(The following story by Aaron Nathans appeared on the News Journal website on March 7, 2010.)
PORT OF WILMINGTON — The folks at Dole are looking forward to the day when a deeper shipping channel on the Delaware River might allow them to bring in their fruit in bigger ships.
But first, they want their equipment to stop getting stuck in the mud in the yard, where the port still has not laid down pavement.
“It’s a quagmire,” said Stuart Jablon, the fruit importer’s Wilmington-based vice president for operations. The port also must find a way to keep the cranes from breaking, he said.
The long-delayed river dredging was advertised as an economic boon for ports along the river, a way to attract the big, lower-riding ships with imports from the Far East once the widened Panama Canal debuts in 2014.
Observers say the dredging alone will bring little new business, or jobs, to Wilmington without significant investments to expand facilities that are near capacity and upgrade aging facilities.

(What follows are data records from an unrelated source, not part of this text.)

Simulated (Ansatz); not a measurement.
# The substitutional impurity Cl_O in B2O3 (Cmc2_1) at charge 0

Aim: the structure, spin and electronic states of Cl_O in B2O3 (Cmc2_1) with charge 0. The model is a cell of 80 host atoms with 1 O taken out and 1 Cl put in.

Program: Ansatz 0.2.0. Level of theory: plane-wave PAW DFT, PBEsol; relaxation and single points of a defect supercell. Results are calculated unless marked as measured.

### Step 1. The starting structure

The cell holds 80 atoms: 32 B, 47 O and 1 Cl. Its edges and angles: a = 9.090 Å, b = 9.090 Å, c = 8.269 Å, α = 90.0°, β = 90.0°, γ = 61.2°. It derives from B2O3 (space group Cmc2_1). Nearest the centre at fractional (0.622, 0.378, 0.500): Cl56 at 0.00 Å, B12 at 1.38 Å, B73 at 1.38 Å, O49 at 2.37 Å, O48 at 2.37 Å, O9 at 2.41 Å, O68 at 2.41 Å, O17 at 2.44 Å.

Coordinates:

At best, a deeper channel is viewed as a step needed to keep current tenants of the port happy, setting the stage for possible future growth.
Dennis Rochford, president of the Maritime Exchange for the Delaware River and Bay, said deepening the channel from 40 feet to 45 feet will help ports along the river to be competitive with the other East Coast ports.
And with the Panama Canal improvements, and growing rail delays for shipments from Long Beach, Calif., Rochford said, maritime activity is expected to pick back up in the coming years.
“You’ve got to look forward to say, ‘Where do you want to be when the economy rebounds?’ ” Rochford said.
The 102.5-mile deepening project from Camden, N.J., to the Atlantic Ocean began Monday after the last court challenge from environmentalists was rebuffed.
The dredging is expected to cost $308 million, and take five to seven years.
The federal government is expected to pay 65 percent of the costs, and 35 percent would be borne by the Philadelphia Regional Ports Authority.
Pennsylvania is prepared to pay even more to reap the benefits of dredging.
That state has pledged $25 million toward the planning and permitting of an expansion project at the Port of Philadelphia, building a new terminal designed to receive additional container deliveries. The port authority and state will solicit private investors to construct the project, which is estimated to cost $400-500 million, said Bill McLaughlin, a port spokesman.
Port officials are confident they can at least double the port’s container traffic with the expansion, McLaughlin said.
The Norfolk Southern railroad has already built a new intermodal transfer facility to move containers onto railroad cars and trucks near the port, although it is not operational because of the economic downturn.
And the port is close to landing a big fish at its current terminal: Hyundai is negotiating to place an auto import and finishing facility there.
At the Port of Wilmington, meanwhile, the warehouses are nearly full, but there are no expansion plans, as the port deals with the problems of today.
The Diamond State Port Corp., which runs the port, has made $41.9 million in budget requests to Gov. Jack Markell, including $15 million for a new crane, and $6.3 million for repairs to berth pilings. Markell has placed $10 million in his proposed bond bill for the port to use as it sees fit.
“You look at our port today, it’s tired. It needs to be fixed. It needs to be paved, it needs the drainage, it needs to look like it’s 2010, not 1990,” said Alan Levin, chairman of the port’s board of directors and the state’s director of economic development.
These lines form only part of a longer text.